Five other children suffered bullet wounds and survived, Miller said. Kylie Langford, 14, was shot in the foot, Cody Langford, 8, was shot in the jaw, Xander Langford, 4, was shot in the back, Mckenzie Langford, 9, had a bullet graze her arm, and 8-month-old Brixon Langford was shot in the chest.

Devin Langford, 13, was not injured but walked 14 miles to get help after hiding his bleeding siblings in the bushes, Miller said.

Rhonita Miller also has three other children who did not accompany her on the trip, according to Miller.

Eight-month-old twins Titus and Tiana Miller were among multiple children who were killed or shot in a roadside ambush in Mexico. Courtesy Kendra Miller

All nine of those killed were American citizens living in La Mora, an agricultural community descended from Mormon settlers that is about 70 miles south of the Arizona border. Many residents have dual citizenship in America and Mexico.

"I am shocked it even happened here," Kendra Miller's father, Kenneth Miller Sr., told NBC News. "We're out in the sticks. We’re nothing nobodies. There’s a drug war going on … the fight for control of the drug monopoly and trafficking has been going on for years. It’s just happened to hit us now."

The family has lived in the area for 50 years, with many currently working as pecan farmers. However, they are considering leaving after the violent attack.

"There's been a lot of talk that none of this is worth it if we lose someone,'' Kendra Miller said.

Rhonita Miller was on a shopping trip to Arizona with her family, while the others were going to Chihuahua to visit family, Miller said.

"As I understood it, there was a number of people that were in a motorcade, there were several families traveling to another community, and not very far out of La Mora then their family came under attack and there was a number of vehicles, three of them in particular, that were shot and one of them was set fire,'' Willie Jessop, a relative of one of the victims, said on TODAY Monday.

Mexican national police and military forces are searching for the gunmen. President Donald Trump also tweeted about the incident on Tuesday morning.

"A wonderful family and friends from Utah got caught between two vicious drug cartels, who were shooting at each other, with the result being many great American people killed, including young children, and some missing,'' he wrote. If Mexico needs or requests help in cleaning out these monsters, the United States stands ready, willing & able to get involved and do the job quickly and effectively."

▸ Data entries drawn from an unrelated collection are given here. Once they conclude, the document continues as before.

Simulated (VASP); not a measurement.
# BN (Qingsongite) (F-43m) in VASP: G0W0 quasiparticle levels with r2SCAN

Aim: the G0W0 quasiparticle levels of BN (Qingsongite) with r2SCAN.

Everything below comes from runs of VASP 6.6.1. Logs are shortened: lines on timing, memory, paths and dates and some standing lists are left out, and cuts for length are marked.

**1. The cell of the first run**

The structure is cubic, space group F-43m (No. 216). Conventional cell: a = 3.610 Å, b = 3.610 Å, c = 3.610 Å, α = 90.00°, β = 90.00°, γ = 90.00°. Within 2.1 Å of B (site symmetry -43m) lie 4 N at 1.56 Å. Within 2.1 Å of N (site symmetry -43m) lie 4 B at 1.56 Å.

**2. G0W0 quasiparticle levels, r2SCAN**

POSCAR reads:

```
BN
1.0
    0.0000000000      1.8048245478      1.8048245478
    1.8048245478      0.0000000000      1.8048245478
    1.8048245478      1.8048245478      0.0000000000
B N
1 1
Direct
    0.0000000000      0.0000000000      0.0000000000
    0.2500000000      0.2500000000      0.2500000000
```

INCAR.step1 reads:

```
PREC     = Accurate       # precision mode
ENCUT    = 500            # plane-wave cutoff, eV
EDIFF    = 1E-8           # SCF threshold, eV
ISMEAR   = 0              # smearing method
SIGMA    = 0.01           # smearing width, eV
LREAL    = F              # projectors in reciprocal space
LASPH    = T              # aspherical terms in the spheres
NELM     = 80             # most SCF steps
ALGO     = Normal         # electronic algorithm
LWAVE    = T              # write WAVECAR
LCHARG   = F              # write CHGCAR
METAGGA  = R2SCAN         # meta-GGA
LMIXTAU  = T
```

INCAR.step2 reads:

The attack is the latest in a string of violence across the country, including an attack in the state of Michoacan last month in which 14 police officers were killed.

Cartel gunmen also attacked the city of Culiacan last month and forced the government to release the son of drug kingpin Joaquin "El Chapo" Guzman Loera after authorities captured him earlier in the day.

A spokesman for the U.S. State Department told NBC News they are aware of the reports of the attack on the American families but had no further comment.